Today’s notice focuses on Mexican spotted owls, rare birds who depend on the rugged canyon and forest habitat of the Southwest. Federal data estimates there are roughly 1,300 known owl territories in the U.S., representing only a few thousand birds in small, fragmented and declining populations. Mexican spotted owls have been protected as threatened under the Endangered Species Act since 1993.

“The Lower San Pedro watershed is one of Arizona’s most important wildlife corridors, and this exploration project is pushing industrial disturbance into a landscape that is already under pressure,” said Melissa Crytzer Fry, chair for the Lower San Pedro Watershed Alliance. “When agencies ignore clear evidence and fail to follow the law, local communities are left to defend the river, the habitat and the species that make this place irreplaceable. We shared trail camera images with the BLM showing Mexican spotted owls in the area and were utterly ignored.”

The groups say the BLM approved the drilling project last summer despite receiving photographs showing Mexican spotted owls in the area. The agency still concluded the species was “not present” and failed to initiate consultation with the Fish and Wildlife Service, as required by the Endangered Species Act.

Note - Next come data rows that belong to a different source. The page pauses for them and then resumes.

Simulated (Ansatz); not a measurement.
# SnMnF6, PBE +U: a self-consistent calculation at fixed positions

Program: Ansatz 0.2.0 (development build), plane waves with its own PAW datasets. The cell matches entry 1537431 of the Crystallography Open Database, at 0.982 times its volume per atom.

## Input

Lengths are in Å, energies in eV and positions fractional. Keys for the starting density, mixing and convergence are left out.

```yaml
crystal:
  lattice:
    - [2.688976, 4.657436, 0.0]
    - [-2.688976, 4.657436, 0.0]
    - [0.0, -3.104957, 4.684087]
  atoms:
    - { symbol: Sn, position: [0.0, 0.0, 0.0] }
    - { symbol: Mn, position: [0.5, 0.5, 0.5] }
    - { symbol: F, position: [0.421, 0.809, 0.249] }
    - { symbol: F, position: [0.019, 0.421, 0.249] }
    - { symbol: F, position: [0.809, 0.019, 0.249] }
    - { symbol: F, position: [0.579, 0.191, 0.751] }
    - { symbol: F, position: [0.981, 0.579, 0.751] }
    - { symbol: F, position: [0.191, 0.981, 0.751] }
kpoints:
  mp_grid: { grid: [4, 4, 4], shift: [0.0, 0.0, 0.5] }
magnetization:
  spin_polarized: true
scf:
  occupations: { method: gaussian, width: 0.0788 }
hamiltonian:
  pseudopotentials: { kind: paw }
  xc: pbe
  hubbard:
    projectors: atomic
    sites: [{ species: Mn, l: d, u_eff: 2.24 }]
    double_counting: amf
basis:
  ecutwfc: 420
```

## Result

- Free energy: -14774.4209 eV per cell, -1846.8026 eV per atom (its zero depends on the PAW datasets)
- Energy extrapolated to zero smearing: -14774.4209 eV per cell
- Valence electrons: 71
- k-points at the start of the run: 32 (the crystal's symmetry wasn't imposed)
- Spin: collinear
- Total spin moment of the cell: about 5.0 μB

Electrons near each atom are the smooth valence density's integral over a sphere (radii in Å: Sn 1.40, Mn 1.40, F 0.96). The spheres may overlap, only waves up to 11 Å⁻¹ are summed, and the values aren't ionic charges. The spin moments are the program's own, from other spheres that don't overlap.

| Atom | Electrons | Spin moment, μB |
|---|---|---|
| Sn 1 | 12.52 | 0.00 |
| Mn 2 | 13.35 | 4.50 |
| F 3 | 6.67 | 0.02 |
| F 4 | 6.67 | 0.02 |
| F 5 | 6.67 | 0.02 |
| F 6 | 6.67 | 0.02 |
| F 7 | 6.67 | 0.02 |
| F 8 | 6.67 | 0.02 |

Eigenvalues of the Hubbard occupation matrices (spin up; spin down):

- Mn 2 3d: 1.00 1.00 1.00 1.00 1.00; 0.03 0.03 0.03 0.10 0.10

The Copper Creek project is already underway, bringing industrial drilling, bright lights, heavy noise, truck traffic, surface disturbance and groundwater pumping into sensitive habitat in and around Copper Creek Canyon, an important tributary of the Lower San Pedro River. These public lands and waterways support significant wildlife resources, including habitat for one of the Southwest’s most vulnerable owl species, and require management based on the best available science.

The notice letter also challenges the agencies’ analysis of harms to the threatened yellow-billed cuckoo, saying they failed to adequately assess how exploration-related groundwater pumping and noise could affect the bird’s habitat in the Lower San Pedro watershed. Cuckoo rely on healthy streams for habitat and prey during their nesting season.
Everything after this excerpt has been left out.